Sep. 14th, 2009

walkitout: (Default)
Okay, maybe not:

"To be frank, it has been frustrating to try to assess that viability when the value of an asset is based on the nature of its acquisition rather than the way in which it is managed or the way in which its economic value is likely to be realized."

Elizabeth Duke, a Fed Governor. Here's the whole thing:

http://www.federalreserve.gov/newsevents/speech/duke20090914a.htm

h/t Calculated Risk

That is an _awesomely_ wonderful quote. She is using it in a particular context (she's a regulator), but it is soooooooo true about damn near everyone in the financial community and as an investor it drives me fucking bananas.

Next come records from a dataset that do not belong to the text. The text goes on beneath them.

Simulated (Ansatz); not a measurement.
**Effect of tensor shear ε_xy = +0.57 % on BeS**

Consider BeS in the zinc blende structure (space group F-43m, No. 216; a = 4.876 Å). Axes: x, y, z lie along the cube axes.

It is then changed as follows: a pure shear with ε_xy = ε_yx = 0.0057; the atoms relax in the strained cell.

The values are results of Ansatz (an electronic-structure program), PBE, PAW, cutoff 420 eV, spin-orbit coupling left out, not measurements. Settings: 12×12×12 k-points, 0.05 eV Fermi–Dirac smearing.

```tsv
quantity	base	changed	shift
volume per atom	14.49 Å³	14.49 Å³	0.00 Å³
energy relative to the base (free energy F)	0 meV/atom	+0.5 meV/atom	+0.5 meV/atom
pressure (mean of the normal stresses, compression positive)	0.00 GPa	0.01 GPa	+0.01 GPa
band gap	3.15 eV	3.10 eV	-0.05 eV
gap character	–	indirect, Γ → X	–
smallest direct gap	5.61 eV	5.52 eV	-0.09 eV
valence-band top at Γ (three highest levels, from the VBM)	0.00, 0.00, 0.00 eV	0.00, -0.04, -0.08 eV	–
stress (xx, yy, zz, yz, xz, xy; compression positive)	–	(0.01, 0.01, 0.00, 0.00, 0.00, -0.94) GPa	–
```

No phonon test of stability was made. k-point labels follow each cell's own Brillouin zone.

ETA: I'm going to try to translate that into words of few syllables:

Sucks to judge by the price paid, instead of how well it is run or what it might earn.

As much as I prefer anglo-saxon roots to latinate ones, I still like the way she said it better.

ETAYA: CR's commentary is, as usual, limited, which is fine; at least he pointed to the speech and quoted it extensively. Where he summarizes Duke advocated two different valuations depending on whether the asset was acquired with intent to trade vs. hold and collect, he loses Duke's fine-tuning on what needs to be regulated (don't let people move stuff from one category to the other at will). Most of the speech is about the stress test -- a more detailed and informative description than I had previously read, particularly where it goes into details about how mergers lost transparency, especially in the wake of some regulatory changes, and how that poses problems for regulators and investors and others going forward.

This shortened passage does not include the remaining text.